Opinions, Feb. 24, 2015

The Fourteenth Court of Appeals has released two family law opinions today, Brandon Watson v. Meghan Clark, 14-14-00031-CV, and In the Interest of D.B.J., 14-14-00285-CV.

In the Interest of D.B.J. represents a conflict between contractual child support and the Texas Constitution’s prohibition on imprisoning someone for a debt. Tex. Const. art. I, sec. 18. The parents entered into an agreed final decree under which the father would pay “child support” until four years after the non-disabled child had turned eighteen and graduated from high school, i.e. extending child support through college. Six months after the child graduated from high school, the mother filed a motion for enforcement by contempt and did not assert any other theories of recovery such as breach of contract. The trial court denied the motion for enforcement, finding: 1) the support provisions were not enforceable by contempt because the child had turned eighteen and graduated from high school; and 2) that the agreement extending child support through college could be enforced by breach of contract remedies only if the agreement specifically so provided. In one of many footnotes, the Court of Appeals noted this second finding was premised on cases which relied on superseded sections of the Family Code and, as will be seen below, telegraphs the Court’s doubt on this holding. Relying upon the Supreme Court’s opinion in In re Green, 221 S.W.3d 645 (Tex. 2007) (per curiam), the Court of Appeals found that an agreement by the parties is enforceable by contempt only if the agreement meets the Family Code’s other requirements. Because the Family Code does not permit child support for a nondisabled child to be ordered after the child has turned eighteen and graduated from high school, the agreement at issue was not enforceable by contempt.

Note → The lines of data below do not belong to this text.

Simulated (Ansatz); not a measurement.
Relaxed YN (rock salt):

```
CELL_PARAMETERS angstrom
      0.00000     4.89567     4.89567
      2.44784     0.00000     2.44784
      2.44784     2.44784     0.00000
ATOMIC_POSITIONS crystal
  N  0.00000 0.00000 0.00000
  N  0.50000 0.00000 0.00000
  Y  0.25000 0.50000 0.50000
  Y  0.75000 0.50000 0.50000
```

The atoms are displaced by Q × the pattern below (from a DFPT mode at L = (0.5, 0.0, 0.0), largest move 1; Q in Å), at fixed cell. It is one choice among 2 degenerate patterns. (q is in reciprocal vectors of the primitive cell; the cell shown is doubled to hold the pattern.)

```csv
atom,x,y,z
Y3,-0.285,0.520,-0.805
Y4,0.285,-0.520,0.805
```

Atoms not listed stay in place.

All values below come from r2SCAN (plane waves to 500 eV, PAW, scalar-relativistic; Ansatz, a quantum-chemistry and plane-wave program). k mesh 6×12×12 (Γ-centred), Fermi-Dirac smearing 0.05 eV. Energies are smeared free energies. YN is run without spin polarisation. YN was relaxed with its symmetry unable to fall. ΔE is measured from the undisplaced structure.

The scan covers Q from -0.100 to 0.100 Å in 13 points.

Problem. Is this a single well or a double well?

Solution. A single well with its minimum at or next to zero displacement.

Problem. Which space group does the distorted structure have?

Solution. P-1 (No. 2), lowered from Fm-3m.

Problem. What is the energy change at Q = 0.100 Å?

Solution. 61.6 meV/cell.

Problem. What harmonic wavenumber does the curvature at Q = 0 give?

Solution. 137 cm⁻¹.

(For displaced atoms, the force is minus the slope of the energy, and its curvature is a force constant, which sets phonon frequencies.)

The most interesting thing about the opinion is the larger issues referenced in footnotes. First, the Court of Appeals specifically addressed an approach taken by the Dallas Court of Appeals in a similar case. In In re W.R.B., No. 0-12-00776-CV, 2014 Wl 1008222 (Tex.App.–Dallas, Feb. 20, 2014), that Court of Appeals found that the term “child support” as used in Chapter 154 does not include support for nondisabled children who have turned eighteen and have graduated from high school, and thus section 154.124 of the Texas Family Code which provides for agreements concerning child support does not apply. The Fourteenth Court of Appeals expressed doubt: “We are not convinced that this definitional approach to interpreting section 154.124 is valid” because, the Court of Appeals said, Chapter 154 contains no definition of “child support” and section 101.003(b) provides that in the context of child support, the term “child” includes “a person over 18 years of age for whom a person may be obligated to pay child support.” This definition, the Court of Appeals noted, applies to all of Title 5, including section 154.124. Then the Court of Appeals noted that the Supreme Court has previously interpreted section 154.124 (or its predecessor) as applying in the context of agreed child support past the age of eighteen and graduation from high school, which it would not have done if it agreed with the Dallas Court of Appeals’ approach. It is interesting that the Court of Appeals went out of its way to distinguish the reasoning of a sister court.

Secondly, the Court of Appeals noted somewhat ominously that the court was not reaching an opinion on whether the mother could “properly seek to enforce the support agreement through other means of enforcement provided in the Family Code” (such as obtaining a lien on real or personal property) or through a breach of contract action because “[w]e do note, however, with some concern, that this issue is not entirely clear given the current state of the law.” Stay tuned, folks.

Watson v. Clark is an unfortunate reminder that a motion to reinstate a case must be verified lest, as in this case, appeal rights be lost. Tex. R. Civ. P. 165(a)(3). Watson and Clark entered into an MSA before trial. The mediator filed a mediation disposition report representing the parties had settled; Watson did not appear for trial and the trial court dismissed the case for want of prosecution. Watson then filed two motions, both unverified: 1) a motion to enter an order on the MSA; and 2) a motion to reinstate the case. The trial court denied the motion to reinstate (which the Court of Appeals ruled was a void order). Watson then appealed the order DWOPing the matter. The Court of Appeals cited the Supreme Court’s holding that an unverified motion to reinstate does not extend appellate deadlines and thus the motions did not extend Watson’s appellate deadlines (even if the motion to enter judgment on the MSA was construed as a motion to reinstate the case). Butts v. Capitol City Nursing Home, Inc., 705 S.W.2d 696, 697 (Tex. 1986). Because Watson’s notice of appeal was not timely filed, the Court of Appeals lacked appellate jurisdiction.